On 12 Sep 2012, at 11:57, Roger Clough wrote:


Freud thought that he had explained away God with his book "Moses and Monotheism". What he says in there is probably true, but just because you can give a reason for something doesn't mean that that's all there is to it. If something is true, it would be suprising if it did NOT show up as a social phenomenon. Or it did not show up in myth and folk tales.

I call this the "nothing but" fallacy. It is the bread and butter of
atheists critics of religion. Sam Harris, Hitchens, Dawkins, and the other atheist
critics made a good living based on this fallacy.

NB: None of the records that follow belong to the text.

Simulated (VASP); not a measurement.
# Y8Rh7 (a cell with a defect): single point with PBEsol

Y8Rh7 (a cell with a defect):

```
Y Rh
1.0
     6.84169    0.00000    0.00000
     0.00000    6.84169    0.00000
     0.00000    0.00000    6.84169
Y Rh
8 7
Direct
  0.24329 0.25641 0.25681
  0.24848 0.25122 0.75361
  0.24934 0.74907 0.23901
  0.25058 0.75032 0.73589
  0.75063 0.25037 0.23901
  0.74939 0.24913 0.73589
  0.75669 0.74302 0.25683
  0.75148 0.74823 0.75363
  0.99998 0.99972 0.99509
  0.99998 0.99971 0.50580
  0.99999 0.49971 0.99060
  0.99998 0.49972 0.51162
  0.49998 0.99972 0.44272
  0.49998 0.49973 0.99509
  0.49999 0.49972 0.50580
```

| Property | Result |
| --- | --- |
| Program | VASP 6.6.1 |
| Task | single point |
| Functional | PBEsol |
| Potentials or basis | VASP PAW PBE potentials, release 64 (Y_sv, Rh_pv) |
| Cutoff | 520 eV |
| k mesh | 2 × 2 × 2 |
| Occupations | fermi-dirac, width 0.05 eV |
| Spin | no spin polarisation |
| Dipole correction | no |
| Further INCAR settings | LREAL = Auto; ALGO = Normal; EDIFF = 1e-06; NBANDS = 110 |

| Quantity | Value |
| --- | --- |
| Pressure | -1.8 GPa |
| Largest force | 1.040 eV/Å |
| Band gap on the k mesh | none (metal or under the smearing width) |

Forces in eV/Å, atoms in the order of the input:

Simlilarly critics of the near death experience sometimes
explain away the near death experience as due to some
chemical that the brain exudes as death nears. To repeat,
if the near death esperience is real I would be surprised
if there WEREN'T a physical correlate.

No problem with any of this, unless you see here an argument against comp, in which case I miss it. Actually the main mistake of computationalist materialists is that they reduce machines to just their body, and are doing the "nothing but" fallacy. But computationalism leads to the impossibility of weak materialism, (the doctrine that primary matter exists, or that physicalism is true), and "reduces" the mind-body problem to the search of an explanation of the physical collective "hallucination" (first person plural) from arithmetic/computer science (math).

Bruno







Roger Clough, rclo...@verizon.net
9/12/2012
Leibniz would say, "If there's no God, we'd have to invent him
so that everything could function."
----- Receiving the following content -----
From: Bruno Marchal
Receiver: everything-list
Time: 2012-09-11, 11:13:48
Subject: Re: The poverty of computers


On 10 Sep 2012, at 21:45, John Clark wrote:

On Mon, Sep 10, 2012  Bruno Marchal <marc...@ulb.ac.be> wrote:

> A better question to John would be: explain where consciousness and universes come from

Paraphrasing Mark Twain: Drawing on my fine command of the English language I stood up, looked him straight in the eye, and said "I don't know".

Good. So we can do research.



> Someone who say that he does not believe in God, usually take for granted other sort of God, that is they make a science, like physics,

Science can't explain everything but it beats something like religion which can't explain anything.

Science is not a field, but a methodology, or even just a human (or machine) attitude. Why not apply it in theology?